At some point one almost gets the impression of reading a travelogue. However, what was foundational to her intellectual making was her interactions with a range of noted scholars, engagements with like-minded students, and wide and diverse readings. From writings of Black authors, Ismat Chugtai, Simone de Beauvoir to works of T. S. Eliot. Thapar placed a great emphasis on reading. Her admiration for Nehru (p. 133), and her distaste for other politicians, stemmed in part from the fact that Nehru was well-read. She appears to treat books as gardening manuals through which the complexities of the social world could be navigated.
These readings and interactions in London introduced her to the problems of building secular, plural, democratic, post-colonial societies, and the place of history writing in such an endeavour. Later, at the Jawaharlal Nehru University, an institution extremely close to her that she got a fertile ground for her ideas of ‘New History’ to take root. Impatient with dry political histories, her idea was to develop history under the ambit of social sciences, and in dialogue with other disciplines.

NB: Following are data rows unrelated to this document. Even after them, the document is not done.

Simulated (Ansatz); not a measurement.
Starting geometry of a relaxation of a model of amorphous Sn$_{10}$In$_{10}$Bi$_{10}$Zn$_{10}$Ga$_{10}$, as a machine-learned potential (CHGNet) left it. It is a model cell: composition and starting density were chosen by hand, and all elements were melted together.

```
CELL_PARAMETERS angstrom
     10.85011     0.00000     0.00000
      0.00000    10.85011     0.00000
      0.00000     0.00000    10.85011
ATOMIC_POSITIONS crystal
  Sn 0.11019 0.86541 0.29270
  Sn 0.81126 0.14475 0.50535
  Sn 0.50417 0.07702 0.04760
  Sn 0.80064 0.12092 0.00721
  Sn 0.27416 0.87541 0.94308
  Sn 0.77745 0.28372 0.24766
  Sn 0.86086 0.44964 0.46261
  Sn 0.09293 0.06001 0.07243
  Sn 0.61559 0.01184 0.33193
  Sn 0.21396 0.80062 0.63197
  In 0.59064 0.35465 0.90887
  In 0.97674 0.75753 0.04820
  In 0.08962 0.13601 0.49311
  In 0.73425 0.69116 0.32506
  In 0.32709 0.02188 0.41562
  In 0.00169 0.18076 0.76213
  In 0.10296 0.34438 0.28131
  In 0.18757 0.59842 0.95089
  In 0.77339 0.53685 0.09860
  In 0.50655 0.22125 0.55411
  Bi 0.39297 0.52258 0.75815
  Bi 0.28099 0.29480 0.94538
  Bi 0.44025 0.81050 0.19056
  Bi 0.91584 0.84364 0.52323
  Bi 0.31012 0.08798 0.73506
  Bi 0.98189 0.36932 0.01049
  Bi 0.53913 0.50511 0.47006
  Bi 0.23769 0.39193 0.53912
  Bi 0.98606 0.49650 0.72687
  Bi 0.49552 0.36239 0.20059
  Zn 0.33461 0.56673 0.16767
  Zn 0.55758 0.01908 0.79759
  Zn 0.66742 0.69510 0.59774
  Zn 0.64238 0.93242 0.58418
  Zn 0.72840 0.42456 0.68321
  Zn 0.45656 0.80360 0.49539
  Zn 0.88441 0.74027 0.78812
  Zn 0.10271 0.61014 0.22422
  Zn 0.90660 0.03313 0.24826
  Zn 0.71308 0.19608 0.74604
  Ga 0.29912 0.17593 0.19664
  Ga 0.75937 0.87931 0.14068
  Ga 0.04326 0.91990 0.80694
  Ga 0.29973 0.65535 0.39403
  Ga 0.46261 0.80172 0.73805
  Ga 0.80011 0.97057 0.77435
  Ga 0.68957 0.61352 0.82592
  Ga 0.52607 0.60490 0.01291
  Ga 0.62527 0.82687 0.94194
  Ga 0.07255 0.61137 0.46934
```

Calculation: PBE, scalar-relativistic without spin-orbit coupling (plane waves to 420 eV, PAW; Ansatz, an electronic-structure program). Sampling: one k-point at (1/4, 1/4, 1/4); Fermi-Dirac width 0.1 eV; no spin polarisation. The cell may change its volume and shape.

It was not sufficient to describe the past, she felt, but what was needed was to explain historical change, social structures and cultural phenomena. A conception of history which stems from her critique of Colonial historical reconstructions of India’s past, whether it’s James Mill’s division of Indian history between Hindus and Muslims, or Max Muller’s conceptualization of the Aryan racial supremacy. It’s specifically here that her lifelong fight with the ideology of Hindutva is rooted in. Hindutva appears to be the lone pest threatening to infest Thapar’s aspirational garden.
According to Thapar, it’s a political ideology which differs from Hinduism, the religious tradition (p.214). The ideology of Hindutva, Thapar proposes, is rooted in Colonial assumptions of India’s past which leads to the idea of Hindu supremacism and majoritarianism. The memoir is not wanting in its critique, but fortunately subsequent chapters are filled with her experience of other historical and political developments. From her opposition to the Emergency declared by Indira Gandhi and her encounters with censorship, to her understanding of the Naxalite movement, Mandal politics, LPG reforms, Ayodhya controversy, and, obviously to the rise of Hindu right-wing in the form of BJP as a hegemonic political power.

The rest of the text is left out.